DCGAN, WGAN and LSGAN: Various interesting network architectures compared

Starting point: DCGAN

As a starting point, I decided to use a DCGAN implementation written in Lasagne for MNIST (source).

I had to modify slightly the generator and discriminator’s network so that they could handle 64×64 colour images. I found the DCGAN to be very unreliable and  it would occasionally manage to learn to generate something that looks like the dataset somewhat only a small fraction of the time. Otherwise, it could spend hundreds or thousands of epochs learning nothing useful.
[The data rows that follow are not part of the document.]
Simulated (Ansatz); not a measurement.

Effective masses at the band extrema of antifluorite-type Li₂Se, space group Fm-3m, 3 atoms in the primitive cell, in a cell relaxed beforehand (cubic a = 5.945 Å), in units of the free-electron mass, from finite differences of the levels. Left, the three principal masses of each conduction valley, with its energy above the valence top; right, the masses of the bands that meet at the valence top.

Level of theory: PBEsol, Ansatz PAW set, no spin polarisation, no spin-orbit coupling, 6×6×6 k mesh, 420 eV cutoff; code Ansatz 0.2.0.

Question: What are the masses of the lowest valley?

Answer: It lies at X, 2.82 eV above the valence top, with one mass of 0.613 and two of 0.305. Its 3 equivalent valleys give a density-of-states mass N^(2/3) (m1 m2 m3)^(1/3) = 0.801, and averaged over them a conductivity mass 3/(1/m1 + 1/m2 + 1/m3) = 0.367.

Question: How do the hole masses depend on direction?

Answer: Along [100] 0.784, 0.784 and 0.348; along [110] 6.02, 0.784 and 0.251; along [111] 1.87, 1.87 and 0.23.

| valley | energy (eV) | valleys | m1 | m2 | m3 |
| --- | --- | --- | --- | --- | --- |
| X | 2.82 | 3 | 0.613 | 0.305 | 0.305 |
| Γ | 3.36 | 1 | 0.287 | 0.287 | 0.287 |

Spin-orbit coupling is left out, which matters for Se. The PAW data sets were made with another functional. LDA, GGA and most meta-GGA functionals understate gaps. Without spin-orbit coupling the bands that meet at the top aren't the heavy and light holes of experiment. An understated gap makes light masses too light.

Here is a set of random sample images produced by the generator of the best DCGAN model I trained:

dcgan

Next model: WGAN

Since the Wasserstein GAN  is reputed to be much more stable under training, I decided to try an implementation. It worked more often than the DCGAN, but still had a high failure rate and was slow to train. Moreover, it had a strange behavior where it would frequently start to learn something for a few hundred epochs and then all of a sudden the critics loss would crash towards 0 in a few epochs and the generator would unlearn everything it had learned and went back to produce garbage.

Problem: limited time and computational resources

In order to save precious time, I implemented a system that would detect when the  critics loss went very low for more than 20 epochs and then abort training. This allowed me to search over a grid of hyperparameters more efficiently.

I did not end up spending much time on WGAN and DCGAN, because I decided to try an even more recent GAN implementation called the LSGAN (Least-Squares GAN). It turned out to produce better results compared to the other 2 implementations.

LSGAN: Best architecture

I tried numerous architectures for the generator and critic’s neural network, but I obtrained the best results with the simplest architecture that I considered, both in terms of training stability and image quality.

Sample images from LSGAN

This is a sample image from my LSGAN. It uses the simplest architecture I tried, with only 3 transpose convolutions.

samples_082

Issues with the LSGAN generator

As you can see from this sample, there is definitely an issue with image quality and noticeable although not too severe mode collapse.

  • Avoiding the checkboard artifacts issue by selecting our transpose convolutions wisely in our generator or by using upsampling via interpolation.
  • Feature Matching, perhaps by changing our loss function or adding an additional weighted term which is based on a distance in an intermediate layer of the discriminator (feature maps space instead of pixels space).

There are known solutions to explore and help with the mode collapse, in particular:

  • Minibatch Discrimination

This will be attempted if time permits.

Improved sample

Here is a sample image. It was produced with the LSGAN architecture #1 using the following parameters:

  • Total training epochs: 1500
  • Learning rate eta: 0.0001
  • Optimizer: RMSProp
  • Batch size: 128
  • Sample images produced at epoch: 254

The image contains 100 samples of size 64×64 pixels each, arranged in a 10×10 grid.

samples_epoch_00254

Artifacts are still present

Even though this image is a lot smoother, the checkerboard artifact mentioned above is still present in every single image, although not very obvious, it can be seen clearly by zooming in and scaling up one of the images in the sample above:

zoomed_samples_epoch_00254

 

Notice that the checkerboard pattern contains a very high-frequency pattern: the intensity alternates every other pixel. Another pattern can be seen to be repeated every 5 pixels and yet another every 9 pixels.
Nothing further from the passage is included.